Why fmap f xs = pure f <*> xs?

Question

class Functor f => Applicative f where
       pure :: a -> f a
       (<*>) :: f (a -> b) -> f a -> f b

"pure" plays two roles:
* The degenerate case when you have a 0-ary function, kind of.
* fmap f xs = pure f <*> xs

I don't understand why

fmap f xs = pure f <*> xs

I mean pure should take any a and return fa . But what does pure f do? Even pure (f <*> xs) makes sense to me.

Answer 1

Maybe a concrete example would be illustrative. Take the list applicative. <*> applies each function from its left operand to each value from its right:

fs <*> xs = [f x | f <- fs, x <- xs]

And pure wraps a value in a singleton list:

pure (+ 1) = [(+ 1)]

So pure f <*> xs = fmap f xs , because <*> applies each function— of which there happens to be only one —to each value, while fmap applies one function to each value:

pure (+ 1) <*> [1, 2, 3]
=
[(+ 1)] <*> [1, 2, 3]
=
[f x | f <- [(+ 1)], x <- [1, 2, 3]]
=
[(+ 1) x | x <- 1, 2, 3]
=
[x + 1 | x <- 1, 2, 3]
=
[2, 3, 4]


fmap (+ 1) [1, 2, 3]
=
[(+ 1) x | x <- [1, 2, 3]]
=
[x + 1 | x <- [1, 2, 3]]
=
[2, 3, 4]

This is also how the <$> and <*> operators work together to apply a multi-argument function over the results of multiple actions, eg:

(*) <$> [1..5] <*> [1..5]
=
((*) <$> [1..5]) <*> [1..5]
=
[(1 *), (2 *), (3 *), (4 *), (5 *)] <*> [1..5]
=
[ (1 *) 1, (2 *) 1, (3 *) 1, (4 *) 1, (5 *) 1
, (1 *) 2, (2 *) 2, (3 *) 2, (4 *) 2, (5 *) 2
, (1 *) 3, (2 *) 3, (3 *) 3, (4 *) 3, (5 *) 3
, (1 *) 4, (2 *) 4, (3 *) 4, (4 *) 4, (5 *) 4
, (1 *) 5, (2 *) 5, (3 *) 5, (4 *) 5, (5 *) 5
]
=
[ 1,  2,  3,  4,  5
, 2,  4,  6,  8, 10
, 3,  6,  9, 12, 15
, 4,  8, 12, 16, 20
, 5, 10, 15, 20, 25
]

This could also have been written pure (*) <*> [1..5] <*> [1..5] .
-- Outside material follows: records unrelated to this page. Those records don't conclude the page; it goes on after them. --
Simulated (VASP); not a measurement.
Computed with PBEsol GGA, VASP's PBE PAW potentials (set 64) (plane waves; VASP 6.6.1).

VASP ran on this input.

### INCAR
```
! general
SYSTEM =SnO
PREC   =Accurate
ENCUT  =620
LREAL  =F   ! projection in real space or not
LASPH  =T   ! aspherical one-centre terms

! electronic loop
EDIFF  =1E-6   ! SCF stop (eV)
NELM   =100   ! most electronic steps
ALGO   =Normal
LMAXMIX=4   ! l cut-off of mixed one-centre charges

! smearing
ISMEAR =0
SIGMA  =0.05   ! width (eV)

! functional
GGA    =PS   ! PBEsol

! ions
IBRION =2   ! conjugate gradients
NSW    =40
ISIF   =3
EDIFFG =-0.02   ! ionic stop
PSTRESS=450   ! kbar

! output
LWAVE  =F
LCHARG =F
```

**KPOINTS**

<$> builds an action (in this case a list) returning (containing) partially applied functions, and <*> takes those functions and applies them to arguments. (And if the function takes more than two arguments, then this may also result in partially applied functions, which can be applied to more arguments with another application of <*> .)

The same laws hold in other “container-like” applicatives such as Maybe or Either e (for some e ), as well as “action-like” applicatives such as IO , Cont r , or Async .

Answer 2

But what does pure f do?

Given, f :: a -> b , we obtain pure f :: f (a -> b) the last f being any applicative functor. This creates a value of the right type to pass as the first argument to

(<*>) :: f (a -> b) -> f a -> f b

I mean pure should take any a and return fa

Exactly -- in this case the a you mention is the function type a -> b I mentioned above.